What May really thought of the Downton Abbey movie

When someone asks me what I thought of the Downton Abbey movie, it feels just like when I went to a long-awaited and very exclusive wedding that everyone wanted to know HOW it was. Because how do you politely say that something that people you care a lot about (yes, I mean Mrs. Patmore and Violet Crawley too) worked really hard on is something you could only appreciate moderately? You can't, right?
So let's conveniently skip the question of how I felt about the movie. Rather ask me if it was nice to see everyone again. To that, my answer is a resounding yes. Wonderful. Man, I missed them so much. Robert Crawley with his dog, lady Mary, Tom of course, Anna Bates, sweet Elsie, Violet with her delightful phrases, so yes, I could have stayed there forever.
The direction is a fairy tale. In the opening scene, it feels like you are dancing with the estate. It must have been busy above Highclere Castle where Downton Abbey was filmed, because each drone shot is more beautiful than the last.

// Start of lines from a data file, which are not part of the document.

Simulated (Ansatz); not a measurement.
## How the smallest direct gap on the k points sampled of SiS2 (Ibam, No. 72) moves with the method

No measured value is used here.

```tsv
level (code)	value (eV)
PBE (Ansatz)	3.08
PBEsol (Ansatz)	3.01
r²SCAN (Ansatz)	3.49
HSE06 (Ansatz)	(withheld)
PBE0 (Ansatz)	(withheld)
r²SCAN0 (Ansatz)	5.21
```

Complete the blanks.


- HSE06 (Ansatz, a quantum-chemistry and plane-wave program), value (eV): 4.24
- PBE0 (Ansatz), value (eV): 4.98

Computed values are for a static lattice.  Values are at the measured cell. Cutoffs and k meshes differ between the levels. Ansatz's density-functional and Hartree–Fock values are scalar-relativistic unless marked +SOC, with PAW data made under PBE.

It also seems that the director held a competition with himself to keep a scene going as long as possible without cutting in the editing. The opening scene is an incredibly clever movement that just keeps going. It almost feels like you are sitting in the house, so clever.
I am also positively surprised by how much effort is put into the first scene, where a letter from the royal family arrives at the castle. You could have settled for a shot of the postman arriving with the letter, but no, we see the letter traveling from London to the station, with a steam train zooming through the most beautiful landscapes of England and thus eventually arriving at the Crawleys after many stages. The TV series already cost a million per episode, and it seems that in this film, they clearly didn't have to worry about the small stuff.
I enjoyed two hours, laughed (even out loud), cried (something with the old Violet), marveled at the direction, and thought a lot about how I will go see it again soon with my mother and that I will buy it – as soon as I can – via Pathé to watch it again at home during the Christmas holidays with my girls. So: is it the best movie ever? Certainly not. Did it make me intensely happy and do I want to watch it thirteen more times? Absolutely.
Downton Abbey, in theaters starting tonight.